If you haven’t been privy to one, you might not understand why it’s such a popular concept. A design sprint is a turbo-charged workshop and prototyping process that gets your team from idea to validation in five days. You dive deep into the problem, sketch out potential solutions, pick the one that has the best potential to solve the problem, make a prototype, and then take it for a spin with some real-life target customers. By the end, you’ll evaluate desirability, know if there’s a market fit, and understand how well users grasp the concept. It’s a winner because it’s quick, won’t break the bank, it’s all about teamwork, and it puts your users front and center. At the same time, it’s a secret weapon to get your team all on the same page, pronto.

There are times when a design sprint is right for your needs (psst, we made a handy checklist to help you know!). And when that happens, the work that’s done in just one week is :chef’s kiss:. If you’ve been in a design sprint, you know what I mean. The magic of focused collaboration of a diverse set of minds, with users front and center, is truly a thing of beauty. It’s like a retreat, an amazing brainstorming session, and a powerful learning experience all rolled into one. 

Did I just sell you on it? Well, pump the brakes, because there are plenty of times when a design sprint won’t work for your project or company. Before you go all-in, know that they aren’t a one-size-fits-all solution. You have to be smart about when and how to invest in it in order to realize the benefits. Problem definition, company culture and hierarchy, and so much more affect the ability for you to leverage design sprints effectively.

Reasons to not do a design sprint can range from deeply seeded issues within your organization to superficial hurdles that can easily be resolved with a round of research or a meeting. Even if you know that your team or product would benefit from a design sprint, keep these obstacles in mind so you can beef up your defensive line and support your team through the sprinting process.

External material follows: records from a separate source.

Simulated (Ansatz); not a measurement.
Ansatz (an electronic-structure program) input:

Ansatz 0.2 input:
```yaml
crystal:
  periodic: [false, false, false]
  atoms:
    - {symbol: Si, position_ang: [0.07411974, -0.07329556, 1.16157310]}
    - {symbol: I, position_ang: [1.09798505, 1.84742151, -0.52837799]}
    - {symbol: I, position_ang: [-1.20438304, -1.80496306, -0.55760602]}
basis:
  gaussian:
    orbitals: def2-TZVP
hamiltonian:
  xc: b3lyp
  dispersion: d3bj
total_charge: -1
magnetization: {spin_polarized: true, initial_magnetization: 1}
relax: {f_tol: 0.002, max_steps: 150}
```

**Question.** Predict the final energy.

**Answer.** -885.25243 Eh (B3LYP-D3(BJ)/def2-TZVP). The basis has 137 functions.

Let’s dig a little deeper into when the answer isn’t design sprints:

  • You’ve Got a Small, Simple Problem: Ha, don’t we all wish we had small, simple problems? But sometimes that really is the case—and if your problem is straightforward, you might not need a design sprint. Figuring out what a button should be labeled on your homepage doesn’t need a week of a team’s time. No need for a full-blown brainstorming session.
  • Your Scope is Too Wide: On the opposite end of the spectrum, if your problem’s so broadly defined that it encompasses a myriad of issues across a wide range of users or products, a design sprint won’t cut it. If you don’t narrow down the problem definition, solutions are spread to thin across the space and you’ll end up chasing your tail. Take a step back and define your problem clearly before you jump to a design sprint.
  • You’re Stymied by Bureaucracy and Regulations: Navigating internal politics and red tape can kill your momentum. Not only does it slow down sprint progress, it also makes it harder to put the learnings you gain from your sprint into action. 

It’s a pretty common misconception that decision-makers don’t need to participate in the design sprint process, but their participation is a key to cutting through the red tape. By staying close to the work, they can better contextualize the learnings and recommendations, which means they can champion the next steps and give meaningful momentum to the project. But, if you can’t get the buy-in you need, your work may end up stilted or halted by bureaucracy, affecting not only your team’s morale, but also your product’s success.

  • Your Organization is Resistant to Change: Some organizations are slow to adopt change, which makes it pretty hard to incorporate the rapid validation goodness of a design sprint. The design sprint is like an Instapot of innovation – you’ll cook twice as fast, and if you aren’t ready for dinner to be served when it’s all done, then you may end up eating a cold meal later. Organizations need to be ready to adopt new solutions coming out of design sprints and implement them quickly to ensure they don’t become stale or, even worse, outdated as the target demographic’s needs change. If your company isn’t ready to move quickly, dinner’s gonna be served too late. And no one likes cold meatloaf.
  • Your Culture Fosters a Fear of Failure: Don’t be afraid to fail; that’s how you learn. Failure is the best part of experimentation and is how we learn what isn’t going to work. Unfortunately, some companies are so focused on taking the right next step (for profits, stakeholder approval, etc) that they aren’t willing to ever fail, even if they learn in the process. 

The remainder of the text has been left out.